What is zchunk?

Over the past few months, I’ve been working on zchunk, a compression format that is designed to allow for good compression, but, more importantly, the ability to download only the differences between an old version of the file and a new version.

The concept is similar to both zsync and casync, but it has some important differences. Let’s first look at how downloading a zchunk file works.

Downloading a chunk file

A zchunk file is basically a bunch of zstd-compressed “chunks” concatenated together with a header specifying the location, size and checksum of each chunk. Let’s take an example with only a few chunks:

Note that the file has three chunks, labeled A, B and C, each with a unique checksum. These checksums are stored in the header.

Now let’s imagine that we want to download a new version of the file:

Note that the new file has two chunks that are identical to the original file and one new chunk. The header in the new file contains the checksums of chunks A, C and D. We start by downloading just the header of the new file:

We then compare the chunk checksums in the old file’s header with the chunk checksums in the newly downloaded header and copy any matching chunks from the old file:

We finish by downloading any remaining chunks, reducing the number of http requests by combining the range requests, and then inserting the downloaded chunks into the appropriate places in the final file:

When we’re finished, you have a file that is byte-for-byte identical to the new file on the server:

Background

What inspired this format is the ridiculous amount of metadata you download every time you check for updates in Fedora. Most of the data from one day’s updates is exactly the same in the next day’s updates, but you’ll still find yourself downloading over 20MB of metadata.

When I first took a look at this problem, there were two potential solutions: casync and zsync.

casync

At first glance, casync looked like it provided exactly what we need, but real-world testing showed a couple of problems. Because casync puts each chunk into a separate file, we downloaded hundreds (and sometimes thousands) of individual files just to rebuild the original metadata file. The process of initiating each http request is expensive, and, in my testing, downloading only the changed chunks took much longer than just downloading the full file in the first place.

The more I looked at casync, the more obvious it became that it’s designed for a different use-case (delivering full filesystem images), and, while close, wasn’t quite what I needed.

zsync

zsync approaches the problem a completely different way, by requiring you to use an rsyncable compression format (gzip –rsyncable is suggested), splitting it into chunks and then storing the chunk locations in a separate index file. Unfortunately, it also sends a separate http request for each chunk that it downloads.

Add to that the fact that zsync is unmaintained and somewhat buggy, and I didn’t really feel like it was the best option. I did find out later that OpenSUSE uses zsync for their metadata, but they put all the new records at the end of their metadata files, which reduces the number of ranges (and, therefore, the number of http requests).

zchunk

After looking at the drawbacks of both formats, I decided to create a completely new file format, with one major design difference and one major implementation difference compared to both casync and zsync.

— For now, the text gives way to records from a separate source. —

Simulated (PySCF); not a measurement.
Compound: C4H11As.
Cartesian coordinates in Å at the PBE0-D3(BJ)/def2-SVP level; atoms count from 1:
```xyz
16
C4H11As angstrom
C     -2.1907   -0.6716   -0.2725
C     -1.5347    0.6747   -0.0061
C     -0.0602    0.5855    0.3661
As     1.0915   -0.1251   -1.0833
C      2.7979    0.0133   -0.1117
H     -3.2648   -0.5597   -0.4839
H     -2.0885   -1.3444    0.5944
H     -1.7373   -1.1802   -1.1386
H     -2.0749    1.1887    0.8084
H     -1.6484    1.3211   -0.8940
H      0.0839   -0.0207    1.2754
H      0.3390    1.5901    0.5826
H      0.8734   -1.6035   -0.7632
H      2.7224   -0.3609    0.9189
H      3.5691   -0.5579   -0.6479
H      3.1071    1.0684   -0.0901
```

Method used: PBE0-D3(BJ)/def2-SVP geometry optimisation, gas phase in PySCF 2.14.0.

Unlike both casync and zsync, zchunk files are completely self-contained. For zsync, you need the archive and its separate index, while casync requires that each chunk be stored in separate files alongside the index. Casync’s method fit its use-case, and zsync’s method works, given that it’s meant to be a way of extending what you can do with already-created files, though it’s hobbled by the fact that you have to intentionally use special flags to make compressed files that give good deltas.

The downside of having a separate index is that you have to make sure the index stays with the file it’s pointing to, and, since we’re creating a new format, there wasn’t much point in keeping the index separate.

The implementation difference is the ability that zchunk has to combine range requests into one http request, a rarely used http feature that is part of the spec. Zsync could theoretically add this feature, but casync can’t because it downloads separate files.

Zchunk will automatically combine its range requests into the largest number that the server will handle (the nginx default is 256 range requests in a single http request, while Apache’s default is to support unlimited range requests), send them as one http request, and then split the response into the correct chunks.

The zchunk format is also designed to store optional GPG keys, so zchunk files will be able to be signed and verified without needing to store the signature in a separate file.

What still needs work in zchunk

The C API for downloading needs to be finalized. I’m leaning towards not actually providing an API for downloading, but rather providing functions to generate the range requests and providing a callback that re-assembles the downloaded data into the correct chunks
Full test cases need to be written
GPG signature integration needs to be written
Python extensions need to be written

What’s needed to get zchunk-enabled Fedora repositories

I’ve written patches for createrepo_c that allow it to generate zchunk metadata, but it needs some work to make sure there are test cases for all the code
I’ve written a patch for libsolv that allows it to read zchunk files, but I still need to submit it for review
I’ve started on the work to get librepo to download zchunk metadata, but I’m not finished yet.

Comments

Luke Hutchison
Tuesday, Jul 3, 2018

Jonathan: Do the chunks have fixed size? If not, is there some sort of “diff” functionality that can be used to align chunk boundaries between a previous and a new version of a file, so that the minimal number of chunks are changed if bytes are inserted or removed somewhere in the middle of the uncompressed file?

Jonathan Dieter
Tuesday, Jul 3, 2018

The chunks do not have a fixed size, but can either be manually ended if you have a format that has natural chunking locations (when chunking the Fedora repository metadata, we create a new chunk after writing each “package” tag), or automatically using the buzhash algorithm. Buzhash basically checks whether a checksum of the last n bytes matches a number, and, if it does, ends the chunk. Adding and removing bytes will only affect the one chunk that was changed.